School district implements new Student Threat Assessment System
What happens when a local student threatens violence or acts violently?
Thanks to a new High Desert Education Service District Student Threat Assessment System, school district staff and community professionals are now armed with a plan that they can immediately put into action.
"The biggest change that you're going to see in this system is when there is a threat from a student in school, you're going to notice that there are a lot more people involved," said Crook County School District Human Resources Director Sean Corrigan.
CCSD has a contract with High Desert Education Service District to develop and adopt a new Student Threat Assessment System. HDESD had hired Misty Groom two years ago to be a Student Threat Assessment coordinator.
"What High Desert ESD wanted to know is if we were interested in adopting the Salem-Keizer model," Corrigan said. "The Salem-Keizer model of assessing student threats is based on the work of John Van Dreal, a nationally recognized student psychologist."
Van Dreal, the director of Safety and Risk Management Services for the Salem-Keizer School District, developed this model for his district. He authored the book "Assessing Student Threats: A Handbook for Implementing the Salem-Keizer System." About half of all school districts in Oregon have since adopted this system.
"It involves more people, it involves more resources, and there is actually some follow-up and some teeth in this system," Corrigan said.
Before becoming HR Director in January, Corrigan was the assistant principal at Mountain View High School in Bend, where he was involved with student threat assessments.
"One thing I recall is we would go through our Level 1, which was a school risk screen, where we would say, 'You know, this kid might be a violent risk to our building or the safety of our schools,'" Corrigan recalls.
He'd send off a request for a full risk assessment to Groom when she worked for Deschutes County Behavioral Health.
"She'd send back these amazing assessments, offering all these recommendations, all these ways to work with this kid," he said. "Eventually, that kid would come back to school, and there wouldn't be any teeth to enforce anything. There'd be no follow-up."
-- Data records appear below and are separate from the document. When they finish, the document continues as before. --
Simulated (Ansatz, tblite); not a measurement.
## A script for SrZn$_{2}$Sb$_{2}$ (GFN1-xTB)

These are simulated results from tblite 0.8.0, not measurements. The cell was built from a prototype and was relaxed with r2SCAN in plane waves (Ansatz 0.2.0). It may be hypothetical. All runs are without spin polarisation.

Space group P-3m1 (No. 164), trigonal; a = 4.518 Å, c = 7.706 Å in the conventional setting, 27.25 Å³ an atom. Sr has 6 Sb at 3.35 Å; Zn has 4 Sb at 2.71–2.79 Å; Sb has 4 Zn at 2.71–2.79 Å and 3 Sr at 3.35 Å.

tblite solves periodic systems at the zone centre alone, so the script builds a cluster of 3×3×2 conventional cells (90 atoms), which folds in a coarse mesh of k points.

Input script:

But the new system is different.
On Aug. 7, Groom trained 18 district staff members at the local district office on the new Student Threat Assessment System.
When a student shows an act of violence or an implied threat of violence, the school administrator, school resource officer, and counselor/school psychologist will determine whether or not there's a need for Level 1 Screening.
If so, the Level 1 Assessment School Site Team will be alerted. This team consists of administrators; counselors/school psychologists; the school resource officer; others who know the student involved, such as teachers, coaches, case managers and campus monitors; and parents, as circumstances allow.
"We have 18 folks that are all experts at Level 1 threat assessments," Corrigan said. "It's an extensive team at the school level that actually assesses the student and surveys everything we need to know about the student. Everybody brings in their best knowledge, best research, does a file review, and you find out everything about you can about these students."
If that team determines that student is still a threat, then they can refer him or her on to the Level II Team.
Corrigan said that PACE, the district's insurer, decided that the system was a good enough preventative device to keep schools safe that they'd sponsor a threat assessment training in Klamath Falls for all the Level II folks.
On Aug. 21-22, Van Dreal trained 10 Crook County professionals, including representatives from the local District Attorney's Office, Lutheran Community Services Northwest, Crook County Sheriff's Office, Prineville Police Department, Crook County Juvenile Department, CCSD Special Education Director Mona Boyd, and Groom from HDESD.
The Level II Team will create a plan or recommendation that could include increased supervision, intervention, placement, community resources or mental health evaluation.
"We've got an outstanding team that can handle students and families on a Level II assessment in order to come up with a plan to get these kids back in school, get them back with a plan for interventions and eventually with a system that is going to support them," Corrigan said.
The Level II Threat Assessment Team will meet every other week, allowing them to follow-up and make sure the team recommendations are being followed.
"It was great training," Boyd said of Van Dreal's session. "The community partners that I went with were incredibly enthusiastic about this. They want to be there to help kids, and it was an amazing experience. I think we can do some really good things with it."
Corrigan hopes the new system will make a big difference in the way threats are handled.
"We're excited about the fact that we've got a great group of leaders from the community on our Level II Assessment Team that are really excited about making this a great opportunity to make our schools safer and to really support these kids," he said. "As we know, most of these kids have been kind of left out, and we'll pull them in and get them the resources and support they need."